Question about VPLEX with RP Local and Remote replication

Hi,

  I am relatively new to VPLEX and I am working with a customer that bought RP local and remote replication on VPLEX Metro.  In this configuration, as I understand it, only one leg of the distributed device is protected by RP.  So my question is what happens if a system moves to non-protected side of the distributed device?  Will the writes get picked up by the splitter regardless of the location? 

Thanks,

Thom

108 Posts

July 13th, 2015 14:00

I think I may have answered my own question.  According to the RP and VPLEX best practices document the splitters have to have a preferred cluster in a VPLEX Metro, if that cluster fails the new writes at the other site will not be protected by RP.  So it only makes sense that if a system is moved to the non-preferred site then any write it makes will not be protected either.

522 Posts

July 13th, 2015 16:00

Correct...if this is not MetroPoint then only one side of the DD volume will be protected. If that site that is protected by RP suffers a failure, you will not have any automated replication on the surviving leg through RP (usually an RP cluster won't even exist at this site sometimes in this topology). If you happen to have the topology where you have an RP cluster at both sides of a VPLEX Metro for protecting different DD volumes, then in a failure scenario you could reconfigure the losing side to push the surviving leg of the DD volume if needed (full sweep, reconfiguration, etc in the RP config is needed).

HTH

108 Posts

July 14th, 2015 07:00

Thanks!

226 Posts

July 15th, 2015 07:00

Thom,

As long as the VPLEX/RP infrastructure is fully operational (i.e. both VPLEX clusters are still operating normally), the splitter will pick up writes on both sides of a distributed volume. If a write arrives at the site with the RPAs, then the local VPLEX Cluster will split that write to the RPAs. If a write arrives at the site without the RPAs, then that site's VPLEX Cluster will mirror the write to the other site's VPLEX Cluster, which will in turn split it to the RPAs.

Hope that helps,

- Sean

108 Posts

July 15th, 2015 09:00

Thanks Sean.  That makes sense.  So in the event that WAN link is down and the system is writing to the non-preferred leg of the distributed device then those writes would not get split.  Obviously if there's a witness involved and it is on the non-preferred cluster all writes would stop.

Thanks,

Thom

226 Posts

July 15th, 2015 11:00

Thom,

If the only failure was a WAN partition, the VPLEX CG at the non-preferred site would be taken offline (both with and without witness)... so the apps would need to switch to writing to the preferred side, where the writes would be split to the local RPAs.

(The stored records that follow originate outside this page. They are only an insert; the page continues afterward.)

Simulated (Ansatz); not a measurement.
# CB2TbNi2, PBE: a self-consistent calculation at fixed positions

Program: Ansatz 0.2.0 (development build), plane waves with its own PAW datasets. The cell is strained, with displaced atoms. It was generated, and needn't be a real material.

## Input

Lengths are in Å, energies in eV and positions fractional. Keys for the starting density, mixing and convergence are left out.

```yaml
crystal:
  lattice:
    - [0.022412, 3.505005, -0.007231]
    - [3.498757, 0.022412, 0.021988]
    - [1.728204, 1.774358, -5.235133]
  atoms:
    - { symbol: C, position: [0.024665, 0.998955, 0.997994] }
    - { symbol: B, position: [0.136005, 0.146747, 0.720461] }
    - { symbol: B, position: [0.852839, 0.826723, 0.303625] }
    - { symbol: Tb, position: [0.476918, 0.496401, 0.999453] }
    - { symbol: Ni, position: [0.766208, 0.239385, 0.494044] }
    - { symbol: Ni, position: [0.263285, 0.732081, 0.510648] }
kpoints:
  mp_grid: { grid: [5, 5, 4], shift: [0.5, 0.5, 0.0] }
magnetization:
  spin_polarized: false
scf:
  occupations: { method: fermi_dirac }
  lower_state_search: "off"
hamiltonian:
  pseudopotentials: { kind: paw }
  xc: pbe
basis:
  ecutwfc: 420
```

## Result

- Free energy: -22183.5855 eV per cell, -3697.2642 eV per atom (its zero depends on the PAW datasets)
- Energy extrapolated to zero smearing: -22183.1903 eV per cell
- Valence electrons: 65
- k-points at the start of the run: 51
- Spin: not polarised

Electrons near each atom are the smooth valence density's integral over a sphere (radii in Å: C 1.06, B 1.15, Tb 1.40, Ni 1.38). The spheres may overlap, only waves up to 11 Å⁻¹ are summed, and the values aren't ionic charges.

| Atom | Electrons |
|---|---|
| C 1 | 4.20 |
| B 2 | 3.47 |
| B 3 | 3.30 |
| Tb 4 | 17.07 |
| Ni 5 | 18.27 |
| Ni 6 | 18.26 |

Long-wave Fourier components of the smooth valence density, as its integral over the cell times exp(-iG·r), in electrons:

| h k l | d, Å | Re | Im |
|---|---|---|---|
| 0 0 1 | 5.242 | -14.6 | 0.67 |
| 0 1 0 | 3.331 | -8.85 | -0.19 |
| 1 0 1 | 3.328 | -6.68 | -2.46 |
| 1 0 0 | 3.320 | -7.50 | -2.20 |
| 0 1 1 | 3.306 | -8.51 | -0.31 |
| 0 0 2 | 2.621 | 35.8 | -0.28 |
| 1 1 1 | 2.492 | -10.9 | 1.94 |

The witness would only keep the CGs at non-preferred site online if it determined that the preferred site was actually down. If you did NOT have witness and experienced that same failure (preferred site goes offline while apps are writing to the non-preferred site), then the non-preferred site would also be taken offline. Having the witness sit in a third failure domain allows it to make more intelligent decisions about when & where to take CGs offline in the event of a potential split brain.